EDF fined millions for disseminating misleading information about U.K. nuclear project

August 5, 2020, 3:21PMNuclear News

The Enforcement Committee of the Autorité des Marchés Financiers (AMF) has imposed a fine of €5 million (about $5.9 million) on Électricitéde France for providing false information about the Hinkley Point C new-build nuclear project in the United Kingdom. The committee has also imposed a €50,000 (about $59,000) fine on EDF’s former chairman and chief executive officer, Henri Proglio. According to a July 30 statement from the AMF, the false information was spread via an October 8, 2014, news release.

The AMF is described on its website as an independent public authority that regulates the French financial marketplace and its participants.

Details: On October 21, 2013, some five years after acquiring British Energy (now EDF Energy), the French utility announced that it had entered into an agreement with the U.K. government on the key commercial terms of contracts relating to the proposed Hinkley Point C project, including that the project would receive a financing guarantee from the U.K. government, with terms and conditions to be defined.

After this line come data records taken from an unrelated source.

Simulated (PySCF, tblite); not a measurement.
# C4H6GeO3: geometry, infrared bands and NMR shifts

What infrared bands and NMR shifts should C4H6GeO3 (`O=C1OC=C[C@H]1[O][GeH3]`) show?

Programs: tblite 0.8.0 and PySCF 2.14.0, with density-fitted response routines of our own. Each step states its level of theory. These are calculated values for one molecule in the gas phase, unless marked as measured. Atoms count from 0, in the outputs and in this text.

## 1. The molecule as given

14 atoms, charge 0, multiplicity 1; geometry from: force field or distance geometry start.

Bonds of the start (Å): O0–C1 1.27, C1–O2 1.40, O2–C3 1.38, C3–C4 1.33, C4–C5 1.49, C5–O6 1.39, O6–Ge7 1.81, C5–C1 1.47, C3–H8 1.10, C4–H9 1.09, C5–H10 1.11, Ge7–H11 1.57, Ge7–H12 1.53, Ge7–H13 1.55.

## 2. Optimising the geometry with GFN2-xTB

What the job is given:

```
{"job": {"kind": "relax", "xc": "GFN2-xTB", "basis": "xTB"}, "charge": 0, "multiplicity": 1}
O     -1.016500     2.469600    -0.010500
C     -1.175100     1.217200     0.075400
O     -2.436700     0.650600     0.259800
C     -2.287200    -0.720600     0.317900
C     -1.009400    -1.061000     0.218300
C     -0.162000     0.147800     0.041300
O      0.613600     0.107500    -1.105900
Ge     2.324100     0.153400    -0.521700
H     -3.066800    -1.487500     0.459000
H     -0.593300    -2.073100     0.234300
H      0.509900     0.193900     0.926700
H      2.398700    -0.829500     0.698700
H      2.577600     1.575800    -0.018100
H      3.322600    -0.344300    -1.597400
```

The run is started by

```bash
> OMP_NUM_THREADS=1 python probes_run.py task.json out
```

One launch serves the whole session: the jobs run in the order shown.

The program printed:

Then, in an October 8, 2014, news release announcing the European Commission’s approval of the agreement, EDF said, “The main elements of the agreements of October 2013 remained unchanged.” That language, the Enforcement Committee determined, was misleading, since there had in fact been substantial changes made to the U.K. guarantee. “EDF had disseminated false information likely to set the share price at an abnormal or artificial level,” the AMF said in its statement.

A separate accusation by the AMF regarding the alleged failure in 2015 of EDF and its current CEO, Jean-Bernard Lévy, to promptly disclose “inside information” related to Hinkley Point C was dismissed.